Not new, but still current
Secondary batteries make up the lion's share (over 80%) of the global battery market and are expected to represent a value of some USD 61 billion in 2015. Being rechargeable, they are irreplaceable for many applications, whether these are mobile or stationary.
The best known and oldest type of secondary battery is of the lead-acid type, which dates back to the 1860s. It is made up of lead and lead dioxide plates submerged in an electrolyte solution containing sulphuric acid. It is still widespread and represents about a third of the secondary battery market.
Irreplaceable for mobile and stationary use
Lead acid batteries are mainly used in the automotive industry, where they are known as SLI (starting, lighting, ignition) batteries and represent about 20% of the total revenue of the battery sector. Other uses include deep-cycle batteries for traction such as forklifts, material handling, and cleaning machines as well as for wheeled mobility applications including golf carts and wheelchairs, and stationary use for EES (Electric Energy Storage) for renewable energies, power backup, and to provide off-grid electric power in emergencies.
Lead acid batteries hold a solid position in the automotive and stationary domains where they are unlikely to be replaced at any time in the near future as they are a well-tried and low-cost option. Overall, lead acid batteries make up a third of the total battery market.

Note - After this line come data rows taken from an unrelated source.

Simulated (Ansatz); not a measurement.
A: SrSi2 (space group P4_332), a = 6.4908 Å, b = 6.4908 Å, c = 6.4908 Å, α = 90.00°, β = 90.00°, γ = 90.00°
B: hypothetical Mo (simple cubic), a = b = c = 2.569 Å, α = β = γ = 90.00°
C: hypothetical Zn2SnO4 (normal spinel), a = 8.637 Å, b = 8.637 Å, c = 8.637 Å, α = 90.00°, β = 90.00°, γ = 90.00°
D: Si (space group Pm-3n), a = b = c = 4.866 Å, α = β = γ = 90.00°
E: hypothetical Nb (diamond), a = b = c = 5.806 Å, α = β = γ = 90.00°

More recent electrochemical systems are also used in the production of secondary batteries, in particular of the dry-cell type. The most common are NiCd (nickel cadmium), NiMH (nickel metal hydride), Li-ion (lithium ion) and Li-ion polymer.
Nickel based batteries, available in small form shapes, are used in applications such as power tools, electric toys, portable electronic devices, and hybrid electric vehicles. These batteries make up around 5% of the battery market.
The most widespread recent rechargeable batteries are of the Li-ion sort, pulled by growing sales of EVs (electric vehicles) and e-bikes of various kinds and the global rapid expansion of personal mobile entertainment, communication and computing devices, such as mobile phones, digital cameras, personal entertainment, and portable computers.
Li-ion is the battery of choice for electronic consumer products. Its share of the market is comparable to that of lead acid batteries but is growing faster.
Safety represents an important area of work for TC 21. The attention of TC21 is mainly focused on safety risks due to electrochemical elements and electricity from high voltage and current, which can have potentially hazardous consequences.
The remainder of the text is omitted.